Many people said similar things, but one note in particular had a real impact on my thinking for the past week or so. I won’t say who it was, because they didn’t give me permission to mention them, but here is the gist of what they said:
First of all, be careful. I am playing with fire here. There are a couple of reasons why my boyfriend acted the way he did towards me, and they all mean I need to be careful, and I should talk through things with him more.
1- He may be scared. Scared of what this has all turned into, and whether it may have gone too far for him. He might be scared that he can’t tell me he is uncomfortable with things because he he thinks that I might leave him if he were to speak up.
2- He may be getting angry at me. Angry that this whole thing started out as his fantasy, and of late, he hasn’t gotten much of the attention, because it’s all been directed to finding/going out with/fucking Alex. If I withhold details, it could make for more resentment, which would make this sort of lifestyle significantly less hot for both of us.
3- He may actually LIKE the idea of me holding back some of the details. Maybe he does think the not knowing is hotter than actually knowing. Maybe his imagination of what I am capable of doing is hotter than me telling him what I actually plan to do.
4- Maybe it was a power thing. Maybe - while I was just joking around with him - he saw it as me taking more control in our relationship, and his reaction was just something he said because he was surprised. That could be “good surprised”, or “bad surprised”, but I wouldn’t know until I talked it through with him.
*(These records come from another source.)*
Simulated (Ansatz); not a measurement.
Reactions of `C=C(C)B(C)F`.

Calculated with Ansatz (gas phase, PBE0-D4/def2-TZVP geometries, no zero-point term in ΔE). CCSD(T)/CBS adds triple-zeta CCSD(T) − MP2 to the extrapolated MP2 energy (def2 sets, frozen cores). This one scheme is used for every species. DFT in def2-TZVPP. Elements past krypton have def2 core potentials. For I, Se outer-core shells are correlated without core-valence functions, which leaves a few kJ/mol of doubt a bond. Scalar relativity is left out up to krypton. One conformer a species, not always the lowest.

So… I thought about it a couple of days. I thought, and thought… And went around with “what ifs” a while. These days, my boyfriend acted pretty normal toward me. He wasn’t moping,or crying, but he wasn’t jubilant and excited either. He was actually pretty neutral. (Side note here - for all the guys that say that women are impossible to read, let me just say that trying to tell if you have crossed a line or not with your boyfriend when you sleep around and tell friends about it- is 10 times harder than reading any lady’s body language or subtle clues to see how she’s feeling). I decided that before I talked to my boyfriend directly about this, I wanted to get another opinion…
On my lunch break, I called Shauna. “Hello, Shauna? Can you meet me for a drink? I have some things I need advice about”. She couldn’t that day, she said that she had already made plans, but the next day she was in. That night I was confused, and worried, and I’m sure I was over-thinking things. It didn’t help that Alex texted me that night too. He just said “hey, are you busy tonight?” I didn’t answer. I felt like I owed it to my relationship to get some answers before I did anything more with Alex. I was sure he will get by without me somehow…
So Shauna and I met the next day for happy hour. I did tell my boyfriend before hand that I was meeting her. I tried to gauge his reaction… “Ok, cool.” That’s it? Yup. Not much there. Angry? Casual? Excited? I couldn’t honestly tell. Shauna and I sat down, and I she immediately asked me about Alex… How did it go? Did I sleep with him? Did I like it? What did my boyfriend say about it? I answered everything honestly. I wanted her advice, so I told her the truth. Until that last question about how my bf reacted.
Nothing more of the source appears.